CRDT - Conflict-free replicated data type

CRDT stands for "Conflict-free Replicated Data Types". It is a data structure that can be replicated and synchronized between multiple devices or nodes without the need for complex conflict resolution. CRDTs are designed to address difficult problems in distributed systems, especially in cases where network partitioning or latency may occur.

Let's imagine a common problem: multiple people collaborating online to edit the same document (such as Google Docs). Each person can make edits on their own device, and these changes need to be synchronized to all other devices. But what if two people make edits at almost the same time in the same location? How should we handle this conflict? This is a typical conflict problem.

Traditional solutions may involve using some form of locking mechanism or conflict resolution strategy, but these methods often make the system complex and perform poorly in cases of network latency or disconnection.
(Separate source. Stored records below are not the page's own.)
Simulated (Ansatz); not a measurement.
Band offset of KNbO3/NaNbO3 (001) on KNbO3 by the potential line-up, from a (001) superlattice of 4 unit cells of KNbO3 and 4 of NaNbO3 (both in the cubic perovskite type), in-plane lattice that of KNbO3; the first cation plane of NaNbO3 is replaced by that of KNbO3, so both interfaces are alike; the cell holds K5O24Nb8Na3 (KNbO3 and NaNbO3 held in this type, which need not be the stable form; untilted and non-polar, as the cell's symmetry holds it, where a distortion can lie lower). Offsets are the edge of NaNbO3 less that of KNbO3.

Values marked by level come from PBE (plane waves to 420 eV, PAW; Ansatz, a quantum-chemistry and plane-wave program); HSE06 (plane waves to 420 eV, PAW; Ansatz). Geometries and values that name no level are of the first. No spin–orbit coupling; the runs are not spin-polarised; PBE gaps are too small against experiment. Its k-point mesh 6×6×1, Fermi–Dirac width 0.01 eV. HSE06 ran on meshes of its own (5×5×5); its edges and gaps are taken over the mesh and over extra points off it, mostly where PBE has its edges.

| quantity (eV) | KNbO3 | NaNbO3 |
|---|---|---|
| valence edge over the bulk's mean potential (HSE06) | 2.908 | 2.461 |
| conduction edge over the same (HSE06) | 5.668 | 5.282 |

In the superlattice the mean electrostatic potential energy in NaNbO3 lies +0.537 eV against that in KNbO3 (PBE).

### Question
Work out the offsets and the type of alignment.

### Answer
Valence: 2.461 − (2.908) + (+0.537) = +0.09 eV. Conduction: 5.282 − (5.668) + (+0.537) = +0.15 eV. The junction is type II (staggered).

CRDTs provide a more elegant solution. The design idea behind CRDTs is that if we can create a data structure where all possible operations on it are commutative (meaning the order of operations doesn't matter and the result is the same), then we can avoid conflicts. This way, each device can freely and independently perform operations without waiting or locking, and then synchronize these operations to other devices. As long as all operations eventually reach all devices, the data state on all devices will be consistent.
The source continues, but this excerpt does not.